So persistent is the plight of small children in Home Truths that the reader may fairly guess at some trauma glimpsed or experienced during the author's childhood in Montreal. In Orphans' Progress, for example, two wretched little girls are locked up in a French-Canadian convent school. Eight-year-old Mildred and twelve-year-old Cathie are bathed every two weeks, the one wearing a rubber apron and the other a muslin shift so they cannot see their own bodies. The state of Mildred's thumb tells it all: "Sucked white, (it) was taped to the palm of her hand."

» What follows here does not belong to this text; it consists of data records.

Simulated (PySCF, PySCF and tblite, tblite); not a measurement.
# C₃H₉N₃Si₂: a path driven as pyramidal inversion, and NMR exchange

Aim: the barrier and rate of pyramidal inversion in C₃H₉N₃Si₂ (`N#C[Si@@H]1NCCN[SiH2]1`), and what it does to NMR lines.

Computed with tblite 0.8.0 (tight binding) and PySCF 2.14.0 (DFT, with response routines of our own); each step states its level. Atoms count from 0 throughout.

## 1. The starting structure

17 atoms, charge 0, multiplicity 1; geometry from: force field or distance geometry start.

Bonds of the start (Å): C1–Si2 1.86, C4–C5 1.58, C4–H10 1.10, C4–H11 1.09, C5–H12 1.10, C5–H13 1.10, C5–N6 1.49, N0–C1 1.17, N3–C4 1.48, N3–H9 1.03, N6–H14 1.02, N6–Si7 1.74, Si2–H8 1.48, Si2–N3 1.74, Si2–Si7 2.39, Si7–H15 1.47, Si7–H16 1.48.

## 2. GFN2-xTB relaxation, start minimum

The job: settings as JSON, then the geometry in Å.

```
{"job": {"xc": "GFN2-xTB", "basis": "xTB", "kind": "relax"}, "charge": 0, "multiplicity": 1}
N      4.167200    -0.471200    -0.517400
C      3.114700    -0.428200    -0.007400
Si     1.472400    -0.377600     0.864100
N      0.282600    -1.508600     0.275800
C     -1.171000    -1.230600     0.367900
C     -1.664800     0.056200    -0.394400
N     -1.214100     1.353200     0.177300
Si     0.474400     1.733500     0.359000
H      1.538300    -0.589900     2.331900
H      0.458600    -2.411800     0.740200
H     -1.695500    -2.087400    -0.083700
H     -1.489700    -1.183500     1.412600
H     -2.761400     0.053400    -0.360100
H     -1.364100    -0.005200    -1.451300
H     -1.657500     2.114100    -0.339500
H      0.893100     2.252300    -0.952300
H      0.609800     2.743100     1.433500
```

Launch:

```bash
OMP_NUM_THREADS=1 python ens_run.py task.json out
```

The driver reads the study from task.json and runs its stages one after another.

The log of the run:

A group of stories under the rubric "Canadians Abroad" finds Gallant's characters pursuing an elusive freedom in Europe. A young woman seeks love on the French Riviera with the most improbable of romantic figures, a retired inspector of prisons in one of Britain's former Asian colonies. When she leaves him she takes up with a fellow "in terrible trouble -- back taxes, ex- wife seizing his salary." A pair of perpetual expatriates seem doomed to misadventure: they pile up debts; they are ostracized by fellow Ca- nadian exiles; they have rows with hotel managers, and their children throw up the foreign food.

All this bad news about Canadians is mercifully tempered by the tale of Linnet Muir, told in the six final stories, which rank among Gallant's best. At 18, Linnet has already been blighted by a cold father and a merciless mother. Battling back with her only weapons, "secrecy and insolence," she manages to make her getaway from parental oppression.

Linnet arrives in Montreal during World War II, alone and with $5 in her purse. As she describes her prospects, "My only commercial asset was that I knew French, but French was of no professional use to anyone in Canada then -- not even to French Canadians; one might as well have been fluent in Pushtu." Still, she perseveres, ultimately finds a job on a local newspaper and sets out to become a writer, much as the author herself did in the late 1940s. Such determination and pluck are rare among Gallant's outcast characters. When the girl's native country fails to meet her standards, she puts up a fight. "If I say . . . that the Winter Palace was stormed on Sherbrooke Street, that Trafalgar was fought on Lake St. Louis, I mean it naturally," she says. "They were the natural backgrounds of my exile and fidelity." Her words seem to echo those of James Joyce's Stephen Dedalus. "I will try to express myself in some mode of life or art . . . using for my defense the only arms I allow myself to use -- silence, exile, and cunning." . That could be the credo of Mavis Gallant's most affecting heroine.